In a pitch-black theater in Old City, a single trumpet sings.
Enormous saxophones eventually chime in and seemingly shake the entire stage with their deep lilting voices.
“An Uptown Romance” by composer and trumpeter Josh Lawrence echoes through the Painted Bride Art Center, and eventually a piano, bass, drum set and guitars are all in on it.
The Fresh Cut Trio, a local Philly jazz trio, uses this workshop and “jam-session” at the Bride once a month as sort of a laboratory to flesh out its new music and pieces for its upcoming record “From The Vine,” which will be released on May 3, accompanied by a release party at the Bride on the same day.
The trio is comprised of composers and musicians Lawrence on trumpet, Anwar Marshall on drums and Jason Fraticelli on bass. As only three parts to the 10-piece band The Fresh Cut Orchestra, the trio invited college and high school musicians from the Kimmel Center Music Program, University of the Arts and Temple to work through its music without getting the whole band together, while giving a show for the Bride at the same time.
With only one rehearsal one day prior to their performance, junior and senior jazz performance majors Max Kraus, who appeared on bass, and Jake Kelberman, who played guitar, said that the experience was fairly unique to what they are usually accustomed to with jazz jam sessions.
“We usually don’t get to work through composed music like this – a lot of the gigs have a set number of songs and players that everyone has memorized,” Kelberman said. “Here we get to work with new guys and see some new faces.”

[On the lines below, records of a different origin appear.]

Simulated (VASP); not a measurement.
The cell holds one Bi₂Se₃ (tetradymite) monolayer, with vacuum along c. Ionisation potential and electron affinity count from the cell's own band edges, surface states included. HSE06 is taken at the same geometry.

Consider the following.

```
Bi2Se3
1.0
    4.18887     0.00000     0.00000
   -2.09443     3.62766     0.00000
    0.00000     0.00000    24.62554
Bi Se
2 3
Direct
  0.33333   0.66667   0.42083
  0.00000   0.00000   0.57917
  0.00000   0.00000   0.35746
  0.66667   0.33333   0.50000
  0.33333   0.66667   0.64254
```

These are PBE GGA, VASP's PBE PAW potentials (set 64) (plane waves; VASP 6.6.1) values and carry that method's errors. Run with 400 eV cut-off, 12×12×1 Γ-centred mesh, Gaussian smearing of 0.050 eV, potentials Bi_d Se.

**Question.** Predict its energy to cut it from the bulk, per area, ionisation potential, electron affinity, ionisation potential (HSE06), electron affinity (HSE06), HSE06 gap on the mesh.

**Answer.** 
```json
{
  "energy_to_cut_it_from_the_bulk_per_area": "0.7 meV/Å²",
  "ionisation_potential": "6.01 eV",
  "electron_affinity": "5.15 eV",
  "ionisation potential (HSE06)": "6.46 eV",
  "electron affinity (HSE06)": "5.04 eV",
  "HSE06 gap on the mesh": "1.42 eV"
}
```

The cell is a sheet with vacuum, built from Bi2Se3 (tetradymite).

For Kraus and Kelberman, finding work in the city and playing at jazz clubs happens pretty frequently. Playing with the trio and a new group of faces from different musical backgrounds added another layer to their experience while in school.
“This is just like an education and gig in one,” Kraus said.
The Sunday show was three hours, consisting mainly of rehearsed original pieces written by members of the trio, but also included some improvised pieces that were open to anyone in the audience who could play an instrument.
All three members of the trio started composing original music in college.
“I wrote a bunch of tunes as a kid but I don’t really count those,” Marshall said. “Some of the first tunes I brought into the group are from college at the University of the Arts. I had to dust them off a little of course.”
The trio’s trumpet player, Lawrence, also an alumnus of University of the Arts, said that he began to write his own music when he realized he would have to pay royalties to play other jazz musicians’ pieces.
“I finally felt comfortable enough to record a solo record but I realized I didn’t want to pay other people to play music,” Lawrence said.
For the trio, jazz is all about mixing music together, evident in the different flavors of music in their own compositions.
“You’re always writing,” Fraticelli said. “I’m always mixing in things that could be a song, whenever I pick up an instrument, even when I’m just messing around.”
The orchestra recently won a jazz residency at the Kimmel Center, where it is required to play a work-in-progress performance, two arts education workshops and a final performance.
Its final performance will be on June 21.